# Gas

Editor-In-Chief: C. Michael Gibson, M.S., M.D. [1]

File:Gas particle movement.svg A gas is a state of matter, consisting of a collection of particles (molecules, atoms, ions, electrons, etc.) without a definite shape or volume that are in more or less random motion.

## Physical characteristics

Due to the electronic nature of the aforementioned particles, a "force field" is present throughout the space around them. Interactions between these "force fields" from one particle to the next give rise to the term intermolecular forces. Dependent on distance, these intermolecular forces influence the motion of these particles and hence their thermodynamic properties. It must be noted that at the temperatures and pressures characteristic of many applications, these particles are normally greatly separated. This separation corresponds to a very weak attractive force. As a result, for many applications, this intermolecular force becomes negligible.

A gas also exhibits the following characteristics:

• Relatively low density and viscosity compared to the solid and liquid states of matter.
• Will expand and contract greatly with changes in temperature or pressure, thus the term "compressible".
• Will diffuse readily, spreading apart in order to homogeneously distribute itself throughout any container.

## Macroscopic

When analyzing a system, it is typical to specify a length scale. A larger length scale may correspond to a macroscopic view of the system, while a smaller length scale corresponds to a microscopic view.

On a macroscopic scale, the quantities measured are in terms of the large scale effects that a gas has on a system or its surroundings such as its velocity, pressure, or temperature. Mathematical equations, such as the Extended hydrodynamic equations, Navier-Stokes equations and the Euler equations have been developed to attempt to model the relations of the pressure, density, temperature, and velocity of a moving gas.

### Pressure

The pressure exerted by a gas uniformly across the surface of a container can be described by simple kinetic theory. The particles of a gas are constantly moving in random directions and frequently collide with the walls of the container and/or each other. These particles all exhibit the physical properties of mass, momentum, and energy, which all must be conserved. In classical mechanics, Momentum, by definition, is the product of mass and velocity. Kinetic energy is one half the mass multiplied by the square of the velocity.

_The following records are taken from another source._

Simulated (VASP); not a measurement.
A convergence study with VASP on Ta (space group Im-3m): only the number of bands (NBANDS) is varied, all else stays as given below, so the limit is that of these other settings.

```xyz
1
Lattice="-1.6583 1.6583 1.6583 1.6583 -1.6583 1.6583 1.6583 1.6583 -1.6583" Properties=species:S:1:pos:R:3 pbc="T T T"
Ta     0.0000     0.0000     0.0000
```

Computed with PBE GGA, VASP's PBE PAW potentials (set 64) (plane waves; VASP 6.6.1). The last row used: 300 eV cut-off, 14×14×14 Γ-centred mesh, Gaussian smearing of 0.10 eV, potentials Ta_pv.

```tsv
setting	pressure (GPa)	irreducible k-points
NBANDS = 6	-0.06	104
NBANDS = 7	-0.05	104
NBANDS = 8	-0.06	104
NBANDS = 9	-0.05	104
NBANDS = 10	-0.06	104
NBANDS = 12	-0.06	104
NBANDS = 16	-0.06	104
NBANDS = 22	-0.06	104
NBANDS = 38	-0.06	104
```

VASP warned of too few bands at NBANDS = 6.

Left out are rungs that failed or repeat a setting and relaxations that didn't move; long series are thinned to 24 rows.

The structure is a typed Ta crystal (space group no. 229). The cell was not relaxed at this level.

The sum of all the normal components of force exerted by the particles impacting the walls of the container divided by the area of the wall is defined to be the pressure. The pressure can then be said to be the average linear momentum of these moving particles. A common misconception is that the collisions of the molecules with each other is essential to explain gas pressure, but in fact their random velocities are sufficient to define this quantity.

### Temperature

The temperature of any physical system is the result of the motions of the molecules and atoms which make up the system. In statistical mechanics, temperature is the measure of the average kinetic energy stored in a particle. The methods of storing this energy are dictated by the degrees of freedom of the particle itself (energy modes). These particles have a range of different velocities, and the velocity of any single particle constantly changes due to collisions with other particles. The range in speed is usually described by the Maxwell-Boltzmann distribution.

### Specific Volume

When performing a thermodynamic analysis, it is typical to speak of intensive and extensive properties. Properties which depend on the amount of gas are called extensive properties, while properties that do not depend on the amount of gas are called intensive properties. Specific volume is an example of an intensive property because it is the volume occupied by a unit of mass of a material, meaning we have divided through by the mass in order to obtain a quantity in terms of, for example,${\displaystyle \textstyle {\frac {m^{3}}{kg}}}$. Notice that the difference between volume and specific volume differ in that the specific quantity is mass independent.

### Density

Because the molecules are free to move about in a gas, the mass of the gas is normally characterized by its density. Density is the mass per volume of a substance or simply, the inverse of specific volume. For gases, the density can vary over a wide range because the molecules are free to move. Macroscopically, density is a state variable of a gas and the change in density during any process is governed by the laws of thermodynamics. Given that there are many particles in completely random motion, for a static gas, the density is the same throughout the entire container. Density is therefore a scalar quantity; it is a simple physical quantity that has a magnitude but no direction associated with it. It can be shown by kinetic theory that the density is proportional to the size of the container in which a fixed mass of gas is confined.

## Microscopic

On the microscopic scale, the quantities measured are at the molecular level. Different theories and mathematical models have been created to describe molecular or particle motion. A few of the gas-related models are listed below.

### Kinetic theory

Kinetic theory attempts to explain macroscopic properties of gases by considering their molecular composition and motion.

### Brownian motion

Brownian motion is the mathematical model used to describe the random movement of particles suspended in a fluid often called particle theory.

Since it is at the limit of (or beyond) current technology to observe individual gas particles (atoms or molecules), only theoretical calculations give suggestions as to how they move, but their motion is different from Brownian Motion. The reason is that Brownian Motion involves a smooth drag due to the frictional force of many gas molecules, punctuated by violent collisions of an individual (or several) gas molecule(s) with the particle. The particle (generally consisting of millions or billions of atoms) thus moves in a jagged course, yet not so jagged as we would expect to find if we could examine an individual gas molecule.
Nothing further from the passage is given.